Sales of $100 Million Homes Rise to Record WorldwideJohn Gittelsohn
The ultra-luxury housing market is scaling new heights as a record number of properties around the world command prices topping $100 million.
Demand for mega-mansions and penthouses has accelerated as wealthy buyers seek havens for their cash and search for alternative investments such as art and collectible real estate, according to a report Thursday by Christie’s International Real Estate, owned by auction house Christie’s. Five homes sold for more than $100 million last year, with at least 20 more on the market with nine-figure asking prices, the brokerage said.
“You’re looking at a universe of over 1,800 billionaires who are starting to become members of this club of collectors of the most unique and incredible real estate in the world,” Dan Conn, chief executive officer of Christie’s International Real Estate, said in a telephone interview. “It’s something they’ll hold onto for a lifetime, the same way they’ll hold onto a Picasso or a Warhol or any number of the great pieces of art we’ve sold over the years.”

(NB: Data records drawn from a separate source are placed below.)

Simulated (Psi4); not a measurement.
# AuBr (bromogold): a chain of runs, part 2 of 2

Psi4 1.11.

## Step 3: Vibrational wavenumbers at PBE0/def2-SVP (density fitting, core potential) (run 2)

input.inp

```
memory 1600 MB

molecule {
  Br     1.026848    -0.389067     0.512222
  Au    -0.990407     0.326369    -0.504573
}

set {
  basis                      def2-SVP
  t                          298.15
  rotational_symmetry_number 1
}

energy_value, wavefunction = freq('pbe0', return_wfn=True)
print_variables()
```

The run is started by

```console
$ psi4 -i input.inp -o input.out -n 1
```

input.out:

Sales are likely to increase this year with more newly built properties and off-market homes trading for at least $100 million, Conn said. Demand is growing among affluent Americans and Europeans; billionaires from unstable economies, such as Russia and Middle Eastern countries; and buyers from mainland China, who were barred from investing overseas before 2012 and since have snapped up houses in cities including Hong Kong, Los Angeles, New York and London, he said.
“People want trophy homes,” Eyal Ofer, a Monaco-based shipping and real estate magnate, said in interview earlier this week at the Milken Institute Global Conference in Beverly Hills, California. “They’re a scarce commodity. And they’re better than gold because you can boast about it.”
Last year’s sales of homes for at least $100 million were led by an East Hampton, New York, estate purchased for $147 million by Barry Rosenstein, managing partner at hedge fund Jana Partners. The other top sales were a $146 million villa in Saint-Jean-Cap-Ferrat, France; a $120 million estate in Greenwich, Connecticut; a $104 million Hong Kong residence; and a $100.5 million duplex penthouse in New York’s One57 condominium tower, according to Christie’s.
Not all the properties went for close to the asking price. The Greenwich estate that sold for $120 million was originally listed for $190 million.
The fact that asking and sales prices for ultra-luxury properties are reaching new heights isn’t a sign of problems in the broader market and shouldn’t raise concerns that last decade’s housing bubble will be repeated, Conn said.
“I think of this market as fundamentally different from the rest of the market,” Conn said in an interview Thursday on Bloomberg Television’s “Market Makers.” “In order to buy one of these properties, you have to be in the billionaires club.”
Just one home sale exceeded the $100 million mark in 2013, following four such transactions in 2012 and three in 2011, Christie’s reported.
Residences currently on the market with asking prices at that level include a $400 million Monaco penthouse, a $365 million London manor and a $195 million estate in Beverly Hills, California, according to Christie’s. France’s Cote d’Azur, a getaway for jet-setters, has homes with asking prices of $425 million and $215 million.
The report analyzed home sales in 10 cities known for prime property and 70 additional markets, including weekend getaways, vacation resorts and suburban locations. The 10 cities are Dubai, Hong Kong, London, Los Angeles, Miami, New York, Paris, San Francisco, Sydney and Toronto.
The average starting price for a luxury home was $2 million in the areas Christie’s studied. It defines a luxury home as having a combination of location, such as a prominent street address, and amenities such as privacy, urban conveniences or collectible architectural quality.
London luxury homes averaged $4,119 a square foot, the most expensive of the top 10 cities. Beverly Hills and neighboring areas of Los Angeles had the highest luxury entry-price point, at $8 million. Toronto had the fastest sales pace, with prime properties finding a buyer an average of 31 days after listing. Dubai had the highest share of international and non-local buyers, at 75 percent.